CLICCS
and Society (CLICCS)
Photo: UHH/Denstorf
10 July 2026, by Michael Schnegg, Julian Sommerschuh

Photo: Tiana Rogge
What role can hope play in addressing climate change and the ecological crisis? Under the title ‘Climate Hope’, international anthropologists and philosophers discussed this topic from 2 to 4 July 2026 at the fourth ‘Hamburg Symposium on Philosophy and Anthropology’. Michael Schnegg and Julian Sommerschuh from sub-project S1 organised a workshop in collaboration with the Hamburg Institute for Advanced Study (HIAS).
The starting point was the observation that debates on climate change are strongly shaped by fear, despair, and a sense of powerlessness. These emotions can motivate action, but they are also associated with psychological strain, social exhaustion, and political paralysis. The workshop therefore asked under what conditions climate hope emerges, which forms of hope are helpful or problematic, and what effects hope has on individual and collective action.
It became clear that hope cannot simply be understood as a positive counter-emotion to fear. There was broad agreement that some hopes need to be relinquished: the hope for a complete “solution” to the climate problem, for a return to untouched pre-industrial conditions, or for full human control over the ecological future.
At the same time, there was agreement that the existence of problematic hopes should not lead us to abandon hope as such. Rather, what is needed are concrete hopes for desirable futures: for greater justice, for the preservation of conditions that allow human and nature to live and flourish, and for forms of coexistence that can endure even under uncertain conditions. In addition, the workshop highlighted a less goal-oriented dimension of hope: an attitude of bearing, persistence, wayfinding, (re)orientation, and perception that enables people to remain capable of action even where clear solutions are lacking.

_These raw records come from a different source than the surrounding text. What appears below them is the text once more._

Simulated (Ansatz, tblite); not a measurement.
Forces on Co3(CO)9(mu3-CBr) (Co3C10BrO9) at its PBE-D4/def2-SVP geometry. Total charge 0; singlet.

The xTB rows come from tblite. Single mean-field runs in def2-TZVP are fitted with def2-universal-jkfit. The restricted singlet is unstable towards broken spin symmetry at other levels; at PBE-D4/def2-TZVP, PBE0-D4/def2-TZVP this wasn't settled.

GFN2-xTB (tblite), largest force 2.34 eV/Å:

The exchange between philosophical and ethnographic perspectives proved particularly productive. Philosophical contributions clarified different concepts of hope and raised normative questions about good and bad forms of hope. Anthropological contributions showed how differently people in various regions of the world respond to the climate crisis. In doing so, they made clear that hope often does not arise from abstract optimism, but from concrete relationships: with other people, local communities, land, plants, and animals.
The workshop showed that climate hope is neither an illusion nor a mere mood. It can be understood as a practical capacity to remain oriented, attentive, and capable of action in a damaged and uncertain world. The discussions from the symposium will be continued in a planned edited volume.